Marina mobile homes may find new life

An excavator cleans up debris at the Marina Park mobile home park on Wednesday, December 18. (Scott Smeltzer, Daily Pilot)
(SCOTT SMELTZER / Daily Pilot)

When Marina Park residents vacated their mobile homes to make way for a new public park, the fate of the structures fell to a demolition company.

The crews, who had assumed responsibility for them from the city, planned to raze the Balboa Peninsula site.

But in a twilight-hour negotiation, two Orange County companies purchased many of the mobile homes from the demolition company and intend to move them to other parks.

The slight change in plans may create some savings for the city. It also prevents the structures from going to waste. Some will go to Tustin, others to the Sacramento area, rather than to trash and recycling facilities.

The new residents may not get the harbor views that Marina Park dwellers enjoyed, but they will benefit from the housing option, said Amber Monte, president of the Irvine-based Investment Property Group, which owns 70 mobile home parks throughout the western United States.

“Mobile homes provide some of the best affordable housing there is,” she said. “They were all in decent condition, and they’re totally movable.”

It will be hard to find scenery comparable to Newport’s, especially since mobile home parks in coastal locations are more likely to be shut down because of the value of the land, said Abe Arrigotti, president of Anaheim-based Sierra Corporate Management, which owns about 35 mobile home parks.

“We don’t have any vacation resorts, so they won’t be going anywhere like that,” Monte said.

Graffiti and broken windows marred some of the nearly 60 homes after residents left Dec. 2. Appliances disappeared from some. Still, none was rendered beyond repair.

In fact, one resident had recently refurbished a home for more than $100,000, said John Rettberg, president of the Marina Park Homeowners Assn.

Newport Beach has owned the homes since 2007, when the city bought each for $35,000 as part of a settlement agreement. Although the renters had the option to buy back the homes and relocate them, none did.

The city decided to let the demolition company deal with the mobile homes as it saw fit.

“We didn’t want to be in the position of knowing or having to certify the condition of these mobile homes,” said Leonie Mulvihill, the assistant city attorney. “The expensive part of a mobile home is the relocation component.”

By the time Monte became aware of the homes, the bidding process for demolition of the entire site had already begun.

To stay on track, the city instructed Monte to work out a deal with Unlimited Environmental, which the City Council selected for demolition and tree relocation, said David Webb, the city’s public works director.

The city awarded the Signal Hill-based company a $405,000 contract Oct. 22.
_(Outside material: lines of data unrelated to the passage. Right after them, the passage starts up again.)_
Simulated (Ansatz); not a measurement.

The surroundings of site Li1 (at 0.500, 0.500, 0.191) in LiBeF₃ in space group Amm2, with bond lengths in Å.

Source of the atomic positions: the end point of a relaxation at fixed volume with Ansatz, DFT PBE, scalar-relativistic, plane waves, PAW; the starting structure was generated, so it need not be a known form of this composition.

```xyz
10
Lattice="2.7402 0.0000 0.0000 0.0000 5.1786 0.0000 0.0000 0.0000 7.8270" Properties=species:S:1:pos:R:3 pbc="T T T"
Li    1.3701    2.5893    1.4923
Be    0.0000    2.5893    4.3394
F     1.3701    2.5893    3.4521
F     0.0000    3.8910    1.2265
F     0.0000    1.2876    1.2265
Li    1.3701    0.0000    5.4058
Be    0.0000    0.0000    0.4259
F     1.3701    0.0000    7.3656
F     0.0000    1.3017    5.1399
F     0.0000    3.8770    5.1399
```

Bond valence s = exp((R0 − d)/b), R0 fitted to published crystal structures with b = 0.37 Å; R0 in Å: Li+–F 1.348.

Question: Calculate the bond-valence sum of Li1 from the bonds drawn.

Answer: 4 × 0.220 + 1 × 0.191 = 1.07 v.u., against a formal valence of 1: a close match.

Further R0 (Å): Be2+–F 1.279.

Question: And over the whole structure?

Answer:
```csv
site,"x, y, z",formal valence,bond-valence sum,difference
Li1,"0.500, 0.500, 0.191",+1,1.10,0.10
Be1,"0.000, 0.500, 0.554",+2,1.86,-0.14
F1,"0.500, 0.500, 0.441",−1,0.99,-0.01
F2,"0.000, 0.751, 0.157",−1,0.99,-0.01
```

Unlimited Environmental sold 47 of the homes to Monte’s Investment Property Group and to Arrigotti’s Sierra Corporate Management, which will relocate 30 and 17 of them, respectively. The city expects to receive some credit on the Unlimited Environmental contract as a result.

One tenant has since expressed interest in returning to his relocated home, Arrigotti said.

“I’m happy to sell it back to him,” he said. “We’d love to have built-in buyers for these homes.”

Monte declined to disclose a total price for the transaction. Unlimited Environmental directed questions to Newport Beach.

The remaining 11 homes, deemed unusable for structural reasons, will be demolished as the rest of the site is cleared by early January.